The information has been provided by the Public Authority for Civil Information and shows that expats in the healthcare sector account for 44% of the government’s total expat workforce; in education, 40% of employees are expats. In comparison, expats in Kuwait’s private sector earn less than KD180 on average and account for 60% of expats employed. Around 27% of expats in the country’s private sector earn between KD180 and KD420 and 13% earn more than KD420 (£1,049/$1,393).
Meanwhile, a Kuwaiti MP has introduced a bill to amend the country’s Civil Service Law that will ensure that expats are only employed in the public sector when there are no suitable Kuwaitis for the job – and then only for five years.
The Kuwait Municipality has announced that in the future it will not employ expats for any of its contracts. The Municipality is also looking at the qualifications of those expats it does employ, with a view to terminating contracts if expats are not qualified to hold their jobs.
Research from Lloyds Private Banking has revealed that the pound has fallen in value against two-thirds of currencies over the past year. That’s an improvement on the previous report from the bank, when the pound had fallen against 56 of the 60 currencies monitored.
The best currencies performing against the pound are the Zambian kwacha and the Icelandic krona, which have risen by 14%. The worst performing currency is the Egyptian pound which fell by 100%, though the currency was devalued at the end of last year to help stabilise the country’s economy.

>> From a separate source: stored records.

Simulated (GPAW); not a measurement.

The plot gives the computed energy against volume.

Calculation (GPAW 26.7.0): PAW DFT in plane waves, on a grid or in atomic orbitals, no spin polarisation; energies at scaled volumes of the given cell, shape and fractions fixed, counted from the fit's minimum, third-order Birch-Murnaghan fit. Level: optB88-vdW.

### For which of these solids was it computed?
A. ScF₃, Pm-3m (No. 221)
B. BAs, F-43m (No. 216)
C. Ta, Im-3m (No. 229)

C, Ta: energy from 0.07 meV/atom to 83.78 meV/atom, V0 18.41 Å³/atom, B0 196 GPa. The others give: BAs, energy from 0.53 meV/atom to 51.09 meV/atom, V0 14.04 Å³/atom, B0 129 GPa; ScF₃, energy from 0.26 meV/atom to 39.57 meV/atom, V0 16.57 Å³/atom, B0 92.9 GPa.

The bank’s expatriate banking director, Peter Reid, said: “Over the past year, sterling has had a mixed performance and understandably the pound has appreciated against economies facing problems, especially persistent high inflation countries such as Egypt, Turkey and Argentina.”
Expats who want to buy property in Oman can now do so after a new law came into force – the Sultanate says there could be substantial economic benefits from the move. Under the Royal decree, expats can own real estate and land in areas known as ‘Integrated Tourism Complexes’ (ITC).
To help boost opportunities, Oman has also announced it will build more than 5,000 houses in a project worth more than $10 billion in these areas.
A spokesman for Oman’s Ministry of Tourism said: “This is a positive step to open up the real estate market to Omanis, GCC citizens as well as other nationalities. We have already received applications.” According to BMI Research, the new law is the first time that foreign nationals have been able to buy property of any kind in Oman.
The British love affair for French property is unlikely to end any time soon since low mortgage rates continue to attract buyers, says one estate agency. In addition, French banks are resisting growing pressure to hike their lending costs and rates are now at historic low levels. A typical 10 year mortgage rate in France still remains at around 1.7% and favourable financing conditions help to offset the pound’s exchange rate with the euro.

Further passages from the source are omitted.